Expulsion forces Friday morning evacuated virtually all of the youth who were perched on rooftops and in the synagogue. One girl was treated on the scene after slipping on oil she was preparing to throw from the roof on soldiers and police.

An estimated 100-200 youths have taken up positions in empty homes and green houses in Gadid, in an effort to prevent their evacuation before sundown, when the Jewish Sabbath begins. The government has stated there will be no evacuation during the Sabbath.

There remain about 10 resident families in Gadid, as well as approximately 250 supporters from outside who in the set tires on fire Friday morning to slow down the eviction forces at the entrance of the town. Security forces used a bulldozer to clear an entrance.

Most of the forced evacuation has been non-violent, as has been the case throughout the Jewish towns that have been depopulated thus far.

Those remaining in the community took out a Torah scrolls and prayed in a farewell ceremony before soldiers entered the synagogue and carried them out.

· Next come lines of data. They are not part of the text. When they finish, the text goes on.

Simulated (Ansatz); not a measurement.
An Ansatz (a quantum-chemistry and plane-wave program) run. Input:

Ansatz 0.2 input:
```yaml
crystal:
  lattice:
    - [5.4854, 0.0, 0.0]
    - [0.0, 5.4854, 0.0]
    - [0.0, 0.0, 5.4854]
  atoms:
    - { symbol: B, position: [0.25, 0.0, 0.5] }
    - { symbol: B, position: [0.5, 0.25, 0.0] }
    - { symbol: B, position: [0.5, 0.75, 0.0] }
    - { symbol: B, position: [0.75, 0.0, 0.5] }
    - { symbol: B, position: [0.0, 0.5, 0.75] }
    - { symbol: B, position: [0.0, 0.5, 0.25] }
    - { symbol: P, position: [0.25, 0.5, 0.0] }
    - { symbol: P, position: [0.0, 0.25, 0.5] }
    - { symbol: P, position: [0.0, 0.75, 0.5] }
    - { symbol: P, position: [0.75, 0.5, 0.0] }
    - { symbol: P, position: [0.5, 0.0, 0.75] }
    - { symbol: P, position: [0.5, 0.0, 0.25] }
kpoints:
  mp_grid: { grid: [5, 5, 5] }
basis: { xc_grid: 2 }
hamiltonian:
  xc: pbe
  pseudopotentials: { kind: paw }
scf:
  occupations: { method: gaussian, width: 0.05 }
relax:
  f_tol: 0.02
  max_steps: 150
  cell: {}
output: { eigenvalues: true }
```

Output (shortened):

A number of families that voluntarily left Gadid on Tuesday were taken to a hotel in N'vei Ilan, in the Jerusalem area. The families explained Wednesday morning that the hotel is not at all equipped to meet their minimal needs and is not suitable to accommodate children, "not even for a Sabbath weekend."

People who were promised houses with two bedrooms, to accommodate the parents and two children, have been placed in a single room with two beds for a family of four. One of the Gadid refugees, Tzvika Goddesman, told Israel Radio this week that the families were informed that the rooms are their new homes for the next ten days, not giving them a hint what awaits them following that period.